Chapter 10: The Basics of Capital Budgeting: Evaluating Cash Flows
83. Which of the following statements is CORRECT? Assume that the project being considered has normal cash flows,
with one cash outflow at t = 0 followed by a series of positive cash flows.
a. A project’s MIRR is always less than its regular IRR.
b. If a project’s IRR is greater than its cost of capital, then its MIRR will be greater than the IRR.
c. To find a project’s MIRR, we compound cash inflows at the regular IRR and then find the discount rate that
causes the PV of the terminal value to equal the initial cost.
d. To find a project’s MIRR, the textbook procedure compounds cash inflows at the cost of capital and then finds the
discount rate that causes the PV of the terminal value to equal the initial cost.
e. A project’s MIRR is always greater than its regular IRR.
84. Which of the following statements is CORRECT? Assume that the project being considered has normal cash flows,
with one outflow followed by a series of inflows.

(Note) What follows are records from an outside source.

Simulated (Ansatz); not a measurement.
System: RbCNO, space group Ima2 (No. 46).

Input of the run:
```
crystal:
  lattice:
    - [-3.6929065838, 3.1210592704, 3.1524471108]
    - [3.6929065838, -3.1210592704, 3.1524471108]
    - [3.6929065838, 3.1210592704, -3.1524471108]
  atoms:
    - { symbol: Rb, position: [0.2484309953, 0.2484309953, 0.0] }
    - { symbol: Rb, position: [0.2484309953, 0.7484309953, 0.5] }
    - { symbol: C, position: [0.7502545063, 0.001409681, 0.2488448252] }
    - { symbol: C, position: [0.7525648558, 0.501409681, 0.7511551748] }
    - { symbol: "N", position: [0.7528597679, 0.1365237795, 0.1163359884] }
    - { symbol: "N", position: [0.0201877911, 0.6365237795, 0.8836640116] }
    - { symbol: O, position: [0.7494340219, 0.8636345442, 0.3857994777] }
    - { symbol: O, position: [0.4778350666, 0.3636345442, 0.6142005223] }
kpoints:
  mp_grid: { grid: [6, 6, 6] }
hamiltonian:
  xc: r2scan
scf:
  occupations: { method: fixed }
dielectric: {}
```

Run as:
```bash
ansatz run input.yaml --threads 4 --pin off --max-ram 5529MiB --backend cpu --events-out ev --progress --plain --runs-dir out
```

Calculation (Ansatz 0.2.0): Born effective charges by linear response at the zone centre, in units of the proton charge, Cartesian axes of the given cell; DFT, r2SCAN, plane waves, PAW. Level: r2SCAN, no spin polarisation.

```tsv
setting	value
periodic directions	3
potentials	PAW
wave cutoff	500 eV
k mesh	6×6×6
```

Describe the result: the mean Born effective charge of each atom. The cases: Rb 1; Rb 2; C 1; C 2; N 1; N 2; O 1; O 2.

a. A project’s MIRR is always less than its regular IRR.
b. If a project’s IRR is greater than its cost of capital, then the MIRR will be less than the IRR.
c. If a project’s IRR is greater than its cost of capital, then the MIRR will be greater than the IRR.
d. To find a project’s MIRR, we compound cash inflows at the IRR and then discount the terminal value back to t =
0 at the cost of capital.
e. A project’s MIRR is always greater than its regular IRR.